OK, sorry, I carefully checked again. SBCL also doesn't support compiling files with Mac EOLs. Clozure CL, which I confirmed now, indeed support Mac EOLs. For the reason I can't convert the source files to UNIX line endings, there's a Lisp function for parsing (multi-line) literal strings defined in source files with MAC line endings. It seems that, #\Newline was mapped to "\r" in MCL, thus Lisp forms like (position #\Newline string) doesn't work in MCL for other line endings, especially the UNIX endings, because in this case there would be no #\Newline in the string at all! Of course, by carefully adjusting the source code there must be a way to make the code works in both MCL and SBCL/CMUCL with UNIX line endings, but I don't want to do such modifications unless necessary. There's another workaround solution: if I convert all comments to closed forms: #| ... |#, everything is fine again, but this again changed too much in the original code, not what I wanted. But if there's a small patch to let SBCL/CMUCL recognize '\r' as line separators, it would be the best for me (or others who met the same issue, while I highly doubt there would be anyone). Regards, Chun Tian On 6 September 2017 at 13:59, Robert Swindells <rjs@fdy2.co.uk> wrote:
"Chun Tian (binghe)" <binghe.lisp@gmail.com> wrote:
I'm surprised that CMUCL doesn't support lisp files with traditional Mac EOL, that is, lines are separated by a single '\r', there's no `\n` at all.
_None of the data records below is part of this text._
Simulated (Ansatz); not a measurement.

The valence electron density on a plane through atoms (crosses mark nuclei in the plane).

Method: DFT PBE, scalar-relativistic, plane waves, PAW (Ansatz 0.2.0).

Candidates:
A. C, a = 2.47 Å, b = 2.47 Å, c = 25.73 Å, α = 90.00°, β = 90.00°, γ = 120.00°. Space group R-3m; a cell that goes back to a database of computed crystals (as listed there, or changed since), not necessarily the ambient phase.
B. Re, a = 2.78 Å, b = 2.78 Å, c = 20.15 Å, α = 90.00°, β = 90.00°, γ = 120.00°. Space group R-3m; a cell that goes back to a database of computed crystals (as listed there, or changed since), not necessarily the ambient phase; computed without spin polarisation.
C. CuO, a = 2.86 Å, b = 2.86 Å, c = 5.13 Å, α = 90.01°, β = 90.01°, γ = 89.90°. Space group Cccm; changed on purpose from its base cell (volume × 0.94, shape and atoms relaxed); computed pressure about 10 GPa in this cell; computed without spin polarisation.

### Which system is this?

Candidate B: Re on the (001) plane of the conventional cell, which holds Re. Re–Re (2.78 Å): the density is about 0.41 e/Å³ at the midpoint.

Here is my recent story: I'm porting some old Lisp code originally developed in Macintosh Common Lisp 4.2. All files use Mac EOL. I can't convert them to Unix EOL, because that will break some Lisp functions in MCL. The problem when compiling these files in CMUCL is, if there's a line-based comment starting with semicolon ";", CMUCL compiler will consider all the rest code in the file is at the "same" line, thus they're all commented! It looks like CMUCL has correctly compiled the file (because there's no warning at all), but actually it compiled almost nothing.
SBCL and LispWorks have no such issues, I can imagine Clozure CL must natively support Mac EOL.
Are you sure that SBCL is doing what you want ? The definitions of read-comment look very similar in CMUCL and SBCL.
I also don't understand why you can't convert the source files to UNIX line endings.